Question

A soldier jumps out from an aeroplane with a parachute. After dropping through a distance of \[19.6m\], he opens the parachute and declares at the rate of \[1m{s^{ - 2}}\]. If he reaches the ground with a speed of \[4.6m{s^{ - 1}}\], how long was he in air \[?\]
A. \[10\] s
B. \[12\] s
C. \[15\] s
D. \[17\] s

Answer 1

Hint: To solve this question, we have to learn the formulas about acceleration, velocity and time. And also we have to know what acceleration is, velocity. We know that, Acceleration is the rate of change of velocity and velocity is the rate of change of speed or speed which is necessary for an object to move in a particular direction.

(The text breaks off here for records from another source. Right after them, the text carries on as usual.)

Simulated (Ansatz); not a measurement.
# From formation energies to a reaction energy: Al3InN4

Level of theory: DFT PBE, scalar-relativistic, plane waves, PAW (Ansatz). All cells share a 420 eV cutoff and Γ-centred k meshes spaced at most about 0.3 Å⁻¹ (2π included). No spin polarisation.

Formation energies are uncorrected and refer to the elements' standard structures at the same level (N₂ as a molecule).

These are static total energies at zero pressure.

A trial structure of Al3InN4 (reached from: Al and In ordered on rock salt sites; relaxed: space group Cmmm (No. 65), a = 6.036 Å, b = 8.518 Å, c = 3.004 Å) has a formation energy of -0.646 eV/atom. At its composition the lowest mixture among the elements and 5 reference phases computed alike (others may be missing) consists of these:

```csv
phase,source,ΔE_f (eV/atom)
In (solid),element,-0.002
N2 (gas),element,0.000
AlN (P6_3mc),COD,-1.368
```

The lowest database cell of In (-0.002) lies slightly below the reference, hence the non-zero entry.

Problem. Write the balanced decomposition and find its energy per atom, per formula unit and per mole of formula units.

Complete step by step answer:
Let us consider, the time before opening the parachute is \[{t_1}\]. We are considering h is the height or the distance. U is the initial velocity g is the gravitational acceleration. \[h = ut + \dfrac{1}{2}g{t^2}\], we are going to use this equation to solve this problem. Now after putting the value we get, \[19.6 = 0 + \dfrac{1}{2}9.8{t_1}^2\]
Or, \[{t_1}\]\[ = \]\[2\] s
Now, we are taking \[{v_1}\] as velocity after falling through \[19.6\] m
Now, we know that, \[{v^2} = {u^2} + 2gh\]
Using this equation, after putting the values , we can write,
${v_1}^2 = 0 + 2 \times 9.8 \times 19.6 \\
\Rightarrow{v_1} = 19.6m/s $
Now, we are going to consider, \[{t_2}\] is the time after opening the parachute
We know that,
\[v = u + at\]
Now putting the values we get,
$4.6 = 19.6 - 1 \times {t_2} \\
\Rightarrow{t_2} = 15s$
So, the total time will be \[2 + 15 = 17s\].

So, the write option would be option D.

Note: We can get confused between velocity and acceleration. Speed is equal to distance upon time. and velocity is equal to change of speed upon time. and we know that acceleration is equal to change in velocity by change in time.